A mysterious past, a grand destiny - can one simple diner waitress save the galaxy?
Mini is a diner waitress in a space bar. She has a flouncy skirt, a holopin, and a pretty little apron. She also, apparently, has a mysterious alien past; a past that comes knocking on her door in the form of a tiny red creature called Od. According to Od, Mini is all that stands between the galaxy and an invasion by terrible, soul-sucking creatures from the in-between dimensions. As Mini's galactic experience to-date revolves around serving drinks and picking up after customers, she finds that very unlikely.
The only problem is that Od is right. So Mini reaches for the closest thing at hand – which just so happens to be a frying pan – and gives saving the galaxy a go. She isn't alone, however; she's caught the eye of a rather handsome Galactic Military Commander, and he isn't going to take his eyes off her until he knows exactly what's going on.
The Betwixt Book One is the first installment in the complete two-part action-packed space opera sure to please fans of Odette C. Bell's A Plain Jane.
Good plot, bad execution.
Do not read this if you are looking for a complete story. The book ends with nothing at all resolved.

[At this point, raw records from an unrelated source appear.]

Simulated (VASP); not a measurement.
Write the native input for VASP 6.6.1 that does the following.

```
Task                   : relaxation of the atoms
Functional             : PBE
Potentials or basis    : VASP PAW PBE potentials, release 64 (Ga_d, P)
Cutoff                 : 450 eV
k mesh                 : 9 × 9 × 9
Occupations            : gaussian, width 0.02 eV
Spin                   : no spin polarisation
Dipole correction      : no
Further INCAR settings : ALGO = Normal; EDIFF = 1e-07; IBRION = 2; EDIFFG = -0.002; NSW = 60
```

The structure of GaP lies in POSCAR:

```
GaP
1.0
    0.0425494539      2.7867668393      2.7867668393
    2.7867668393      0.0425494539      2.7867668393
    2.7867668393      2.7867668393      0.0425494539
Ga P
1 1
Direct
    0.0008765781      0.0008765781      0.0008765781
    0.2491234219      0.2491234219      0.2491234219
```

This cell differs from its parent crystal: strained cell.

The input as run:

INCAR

Like many of the self-published authors out there, this one would benefit from a good proofreader and the guidance of an editor/advisor.
Misspellings, misuse of words, and clumsy sentence structure abound. I can deal with that. It is sloppy, and the type of thing that would be dealt with in a good freshman English class, but it does not necessarily mean the work is without merit. Still, if the book was worth the writing, then it is worth some basic polishing and cleanup.
Perhaps the biggest irritant, to me at least, is that the author does not appear to know how to conclude a book. If a book that is part of a series has not set up a conflict, crisis, or central plot theme that is resolved within its pages; if it simply ends mid-story, with not a single issue settled; then what has been created is part of one larger novel rather than part of a connected series of novels.
I get this too, if it was intentional. It is a marketing strategy: "If I leave you hanging mid-story, then you will buy the next book." I get it, but I resent it. I see it as cynical manipulation of the audience, possibly combined with a lack of confidence on the part of the author. If the first book of a series is good, I will buy the next; the writing and the storyline will sell themselves without the need of manipulating the audience. Perhaps the author needs more self confidence.
If, on the other hand, it is just bad technique, then the author has some learning to do.
All of this is unfortunate because the concept and plot lines of the book are fresh and imaginative. Whether it is a lack of technical skills, the lack of an editor, or whatever else contributed to the issues I see here, this author could and should be putting out some super-good work. The creativity is there, but the diligence and/or deeper insight into the craft are not. I would hope that this will change and that we will see this author operating on a much higher level in the future.
Story plot, great idea...but characters so very boring and dumb. Oh please, somebody help this writer...she has great ideas but horrible writing style and follow through...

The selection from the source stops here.